Hmm, this was a daily conundrum, really the most vexatious issue of my younger life (before the lacy dawn of the Kays catalogue lingerie section). Go large and include a max-factor item – a Curly Whirly (back then the size of a ladder) or a Caramac (no one to this day knows what they are made of, but it was rumoured to grow in Scotland) would set you back an ungodly 7p, a Wham bar about 5p, forcing you into major Mojo territory (two for a penny) to bulk up. Alternatively the spread. Jazzies a deffo, as were the white mice, and bonbons (both colours). Anything made of foam was generally good (bananas and shrimp). Cola bottles (fizzy!) galore (better than cubes, unless they're pineapple). Random liquorice allsorts especially the bobbly aniseed one that probably tastes of old people, which children either love or hate. Flying saucers were a bit disappointing, a proper sugar fix was in the sherbet fountain, the liquorice straw would generally gum up quickly, forcing you to basically snort it like a junior cokehead (that was how Daniella Westbrook got started, sherbet). Drumsticks were mostly essential (to this day, some of my fillings are actually a drumstick amalgam). Fried eggs were a bit disappointing. Fizzy peaches, which doubled up as one of your five a day (health hadn't actually been invented back then, sugar could get you through to the evening meal*). Nobody touched Fingers of Fudge, it was fact that you'd grow up to be 'kiddie fiddler' if you ate them.

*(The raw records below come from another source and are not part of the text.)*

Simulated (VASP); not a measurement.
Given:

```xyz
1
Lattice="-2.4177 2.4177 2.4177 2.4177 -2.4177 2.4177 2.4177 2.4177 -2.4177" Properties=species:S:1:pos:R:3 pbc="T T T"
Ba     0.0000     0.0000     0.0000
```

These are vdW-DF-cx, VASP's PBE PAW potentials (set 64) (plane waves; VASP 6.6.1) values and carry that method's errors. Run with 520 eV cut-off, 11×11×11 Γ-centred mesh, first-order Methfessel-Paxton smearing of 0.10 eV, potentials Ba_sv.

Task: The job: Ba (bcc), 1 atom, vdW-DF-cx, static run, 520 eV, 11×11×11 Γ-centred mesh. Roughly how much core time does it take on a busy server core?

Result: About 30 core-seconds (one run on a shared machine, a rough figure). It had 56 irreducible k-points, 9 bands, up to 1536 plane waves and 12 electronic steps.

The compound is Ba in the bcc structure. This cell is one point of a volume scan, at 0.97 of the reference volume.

It was important to remember to leave room for the Fruit Salad (see, well ahead on the climb towards five-a-day before it had even been invented) and Black Jacks, significant parts of any balanced diet.
We used to steal loads of pick n mix from Woolies as they never figured out that putting it at the front was a temptation too much for passing school children on dares. That and employing a guard who had last seen action in the war. The first one. My friend Robert D. was the king of sugary klepto, the emperor of sweet plenty, he'd rob bags of the stuff. Utterly awesome, well, until we saw him buying it. That said, he nicked the money for it from his mum's purse, so kudos. (As a step-up from catalogue jubbles, his dad had the most impressive library of printed smut, which was curated and loaned on thoroughly reasonable terms and with typical kleptic aplomb by his son). By the by, back when Friends Reunited was a briefly a thing, I checked up what he did now, and he's a financial advisor.
Good god, my childhood was carved out of sugar. On Saturday, me and my thirty cousins (to be pedantic, thirty-three) would buy entire kilos of broken biscuits from the market and then go bounce around like we were trapped in a giant pinball machine. The only stricture our collective parents placed upon us was that whatever we did, it was somewhere else because they had cigarettes to smoke.
*potato fritter and chips, or if you were willing to go more exotic, potato fritter and half-and-half chips and rice with curry sauce, though your mum wouldn't let you back in the house if you smelled of curry. Curry didn't actually exist, only chip shop curry, that was only available in the cheerfully racist 'Chinkie' chip shop which, to the best of my knowledge was run by a bloke called Norman who likely couldn't find China on a map of the Orient.